Legal View: Applying copyright law to new technologies still challenging

Lee T. Gesmer, The Daily Record Newswire

Innovative and powerful computing technologies have generated challenging issues under U.S. copyright law in 2013. Two cases illustrate the efforts of traditional content providers to use copyright law to attempt to block disruptive technologies.

Thus far one case has succeeded, and one has failed.

Capitol Records v. ReDigi

Capitol Records, LLC v. ReDigi, Inc., 2013 WL 1286134 (S.D.N.Y. March 30, 2013), addressed the novel question of whether a digital music file, lawfully purchased, may be resold by its owner under the “first-sale” doctrine.

ReDigi, a startup, devised a technical method to allow the resale of iTunes music files and attempted to ensure that no more than one copy existed at a time.

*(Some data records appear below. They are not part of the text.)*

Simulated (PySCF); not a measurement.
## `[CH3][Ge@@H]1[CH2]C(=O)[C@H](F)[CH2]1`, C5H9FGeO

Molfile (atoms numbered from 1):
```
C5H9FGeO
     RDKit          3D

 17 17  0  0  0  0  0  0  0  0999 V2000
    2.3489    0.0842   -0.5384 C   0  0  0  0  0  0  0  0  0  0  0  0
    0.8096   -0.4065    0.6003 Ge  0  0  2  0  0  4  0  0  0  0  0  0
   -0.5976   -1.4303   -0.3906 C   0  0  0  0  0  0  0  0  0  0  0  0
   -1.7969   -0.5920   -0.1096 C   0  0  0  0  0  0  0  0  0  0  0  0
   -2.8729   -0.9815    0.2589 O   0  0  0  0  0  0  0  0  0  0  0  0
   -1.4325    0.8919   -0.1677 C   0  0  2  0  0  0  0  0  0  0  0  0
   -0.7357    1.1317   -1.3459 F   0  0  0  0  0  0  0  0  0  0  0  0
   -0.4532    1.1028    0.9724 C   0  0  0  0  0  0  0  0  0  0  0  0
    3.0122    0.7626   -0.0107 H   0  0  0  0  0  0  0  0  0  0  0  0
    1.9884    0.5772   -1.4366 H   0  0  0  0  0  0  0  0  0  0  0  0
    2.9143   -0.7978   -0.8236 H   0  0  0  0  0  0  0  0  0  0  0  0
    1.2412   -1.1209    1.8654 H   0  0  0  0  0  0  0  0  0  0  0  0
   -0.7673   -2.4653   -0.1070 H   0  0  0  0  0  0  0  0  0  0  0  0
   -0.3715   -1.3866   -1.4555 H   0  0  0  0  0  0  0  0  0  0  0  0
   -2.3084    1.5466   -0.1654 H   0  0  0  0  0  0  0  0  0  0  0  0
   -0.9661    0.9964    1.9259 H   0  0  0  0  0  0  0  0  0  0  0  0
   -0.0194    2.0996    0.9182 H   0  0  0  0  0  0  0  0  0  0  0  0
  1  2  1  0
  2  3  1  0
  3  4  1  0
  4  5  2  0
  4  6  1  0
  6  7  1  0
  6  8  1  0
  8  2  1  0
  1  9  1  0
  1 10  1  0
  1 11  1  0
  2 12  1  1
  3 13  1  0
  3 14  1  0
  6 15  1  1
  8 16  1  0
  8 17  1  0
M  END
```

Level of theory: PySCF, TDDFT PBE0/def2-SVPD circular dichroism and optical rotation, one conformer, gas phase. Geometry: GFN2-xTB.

ReDigi verified that the file on the seller’s computer had been purchased from Apple’s iTunes store, copied it to a ReDigi server (a.k.a. “the cloud”), and simultaneously deleted the copy on the seller’s computer. The seller could stream the file until it was sold, but upon sale ownership was transferred to the buyer and the seller’s access terminated.

That technology ensured (unless the seller went to extremes to evade it) that the seller didn’t sell a copy and keep a copy.

ReDigi intended its system to fit within the copyright statute’s traditional “first-sale” doctrine, which allows “the owner of a particular copy or phonorecord” lawfully made to “sell or otherwise dispose” of “that copy or phonorecord.” (17 U.S.C. §109). This rule of copyright law allows the purchasers of copyright-protected works (books, records, tapes, CDs, DVDs, paintings) to resell physical copies of the works without violating the rights of the copyright owner.

Indeed, without “first-sale” there would be no market for second-hand books.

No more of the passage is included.